July 2, 2007
This article was contributed by Donnie Berkholz
Package management is one of the key defining characteristics of a
distribution. The question of where package management is going should be of
interest to anyone involved with a distribution or administering a
Unix-based box of any sort. In many distributions, package management
appears to have reached a near standstill. For example, the RPM format has
hardly changed in years. In Gentoo, however, ongoing development of package
management is so popular that three separate, actively developed package
managers exist.
Over the past couple of years, many developers have grown increasingly
unsatisfied with Gentoo's default package manager, Portage. Portage is a
high-level interface to Gentoo's package format, a series of scripts called
ebuilds. Unfortunately, Portage wasn't planned out in the first place, and
features have been added ad hoc over the course of many years. Today, it's
extremely difficult to add features to Portage or interface with it because
there are complex interdependencies and a pretty much nonexistent
API. Consequently, two groups of developers decided to start fresh with two
separate projects: paludis and pkgcore.
Paludis is implemented in C++ and bash, with a C++ API and an optional
Ruby scripting API. One of the
biggest features that Portage lacks but Paludis supports is the ability to
remove all unused dependencies of a package when removing that
package. Also, it has a much more flexible configuration system,
user-definable hooks into the build process, user-defined sets of packages,
and clean support for multiple repositories. In Portage, secondary
repositories (called "overlays") are second-class citizens. Furthermore, Paludis
added a number of features Gentoo developers have been requesting for years
that add flexibility to how dependencies can be specified. Paludis contains
a number of modules, including:
- paludis—package installation, removal, and queries
- contrarius—a client for building cross-compiling toolchains
- inquisitio—a package searching client
- qualudis—a quality assurance tool for ebuilds
- adjutrix—a tool for architecture teams
Paludis includes experimental Portage support as of the end of March. This
means you can try it out without wasting time migrating config files over,
which significantly lowers its barrier to adoption.

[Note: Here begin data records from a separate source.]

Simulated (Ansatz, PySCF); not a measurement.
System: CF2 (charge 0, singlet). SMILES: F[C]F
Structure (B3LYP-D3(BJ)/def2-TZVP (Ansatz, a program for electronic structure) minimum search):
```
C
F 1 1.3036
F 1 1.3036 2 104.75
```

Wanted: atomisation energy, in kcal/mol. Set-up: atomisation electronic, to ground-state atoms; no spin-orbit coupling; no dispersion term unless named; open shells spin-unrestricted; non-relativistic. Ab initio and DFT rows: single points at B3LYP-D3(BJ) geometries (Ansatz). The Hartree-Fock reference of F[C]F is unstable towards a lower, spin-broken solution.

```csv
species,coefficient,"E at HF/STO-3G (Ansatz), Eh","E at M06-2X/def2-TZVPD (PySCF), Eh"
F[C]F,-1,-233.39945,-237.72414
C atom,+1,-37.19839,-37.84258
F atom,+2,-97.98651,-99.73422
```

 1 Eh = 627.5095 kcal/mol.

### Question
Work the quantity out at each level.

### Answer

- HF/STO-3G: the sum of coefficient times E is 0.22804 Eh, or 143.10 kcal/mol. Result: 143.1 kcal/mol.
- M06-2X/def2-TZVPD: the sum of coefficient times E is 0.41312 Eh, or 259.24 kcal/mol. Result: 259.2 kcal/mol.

Pkgcore is implemented in Python, the same language as Portage, with a few
time-critical modules in C. It was designed so that there's no reason it has
to be Gentoo-specific—it could easily support other package
formats. Its philosophy is to maintain complete backwards compatibility with
Portage while recoding it in a clean, maintainable, extensible fashion. Some
of the code written for Pkgcore has been pulled back into Portage, such as
the cache-handling code. Its 0.3 release finally reached a point of
usability because it added frontends with comprehensible output—one
that mirrors Portage and another that mirrors Paludis. Despite being in
Python, it runs shockingly fast—it is a good example that not all
programs written in high-level languages need be slow. The Pkgcore API is also viewable online. Some
of the utilities Pkgcore includes are:
- pmerge—package merging and unmerging
- pmaint—repository maintenance: syncing, etc.
- pquery—package searching
- pcheck—QA checker for ebuilds
A couple of interesting features Pkgcore has are N-parent inheritance of
eclasses (a Portage feature that allows inheritance to be used in bash code)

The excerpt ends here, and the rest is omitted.